Environmentalists, unions push Atlantic wind

Environmentalists, unions push Atlantic wind

By AARON NATHANS • The News Journal • December 1, 2010

Environmentalists have traditionally been divided on wind power, torn between a desire to combat climate change with clean energy and the need to protect wildlife from spinning blades and ocean-floor disruptions.

But on today, a coalition of environmental groups came down squarely in favor of the wholesale placement of wind turbines along the Atlantic coast, arguing that birds and fish have much more to lose from the status quo.

With a storm-whipped flag visible from the windows at the Port of Wilmington’s offices, a representative of Environment America called for swift but orderly federal permitting of turbines farms along the coast.

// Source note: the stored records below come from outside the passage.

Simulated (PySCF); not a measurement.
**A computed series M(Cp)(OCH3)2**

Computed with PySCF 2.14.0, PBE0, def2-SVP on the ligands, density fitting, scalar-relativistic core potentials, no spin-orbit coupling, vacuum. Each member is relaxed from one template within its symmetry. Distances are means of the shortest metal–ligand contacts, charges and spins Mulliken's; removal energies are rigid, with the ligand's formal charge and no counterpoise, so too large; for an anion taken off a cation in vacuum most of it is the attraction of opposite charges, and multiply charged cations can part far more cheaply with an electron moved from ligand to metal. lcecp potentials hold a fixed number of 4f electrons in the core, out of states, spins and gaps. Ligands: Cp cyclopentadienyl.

The group jointly authored a report released today with the National Wildlife Federation and Audubon Society, in addition to the Utility Workers Union of America, supporting wind power and spotlighting its potential.

There currently are no offshore wind farms off the coast of the United States, although there are 948 turbines spinning off of European coastlines, producing 2.3 gigawatts of power. China has begun putting turbines in the water, the groups noted.

Citing that potential, developers are lining up to put turbines off the shores of this country, the groups said, estimating that there are 6 gigawatts worth of Atlantic offshore wind projects in various stages of planning from Maine to North Carolina.

That would produce enough power for 1.5 million homes each year, the group reported.

The study relied on data compiled by University of Delaware researchers to tout the “significant offshore wind potential” of the Atlantic Ocean.

“The environmental community is onboard with this,” said Hamna Mela, federal field associate with Environment America, a group of state environmental organizations that branched off from the U.S. Public Interest Research Group several years ago. “Wildlife’s greatest challenges are from global warming and carbon-intensive fuels.”

Offshore wind has been praised for its potential to bring large amounts of nonpolluting power to population centers along the East Coast, as it has done with coastal communities in Europe.
The technology has also been noted for its economic development potential. The port hopes hulking turbines will be assembled there for wind farms along the East Coast, including NRG Bluewater Wind’s planned project off of Delaware’s southern shore.

In addition to its more expensive price tag, there have been concerns that birds could be killed by the turbines, and sea life could be disrupted as monopiles are pounded into the ocean’s floor.

These concerns, the groups said, pale in comparison to the damage inflicted, and expected to be inflicted, from climate change.

“The continued use of fossil fuels and the acceleration of global warming are particularly catastrophic to animals, marine wildlife, and their natural habitats,” the report stated.

The report noted that air pollution from burning fossil fuels such as coal or oil causes potentially deadly human exposure to ground level ozone and smog. For animals, acid rain and airborne mercury have destroyed lakes and contaminated fish, the authors noted.

The oil spill in the Gulf of Mexico is a good example of how animals can be hurt by continued heavy reliance on fossil fuels, said Tony Iallonardo, spokesman for the National Wildlife Federation in Washington.

The report came, coincidentally, on the same day Interior Secretary Ken Salazar announced that the waters off the Mid- and South Atlantic, and portions of the Gulf of Mexico, would remain under an oil and gas drilling and exploration moratorium for seven years.

Mela praised Salazar’s announcement last week that his department would work with states and developers to speed up the permitting process of offshore wind farms. Developers were worried that the seven-to nine-year permitting timeline for offshore wind farms was too long to attract investors.

Salazar announced that environmental reviews could be consolidated, cutting six months to a year from the permitting process.

Mela said more work remains, including funding research and development for offshore wind, and identifying “high-priority sites with limited resource conflicts off the Atlantic for quick and thorough permitting.”

“Offshore wind is ready to take off in Delaware, but we need the Obama administration to clear the runway,” she said.

It’s too early to tell how many wind projects are likely to be constructed, said Matt DaPrato, an analyst with the Massachusetts-based IHS Emerging Energy Research.

The projects with the best chance of being built, he said, are Cape Wind in Nantucket Sound; small test projects in state waters off of Atlantic City and Rhode Island; and the Bluewater Wind project off of Delaware.

Delaware’s natural resources secretary, Collin O’Mara, said the report shows the “incredible interest” in offshore wind, but on the government side, “we have to put the pieces together.”

Those pieces, he said, include the renewal of federal tax credits that wind developers rely upon to make their projects cost-effective.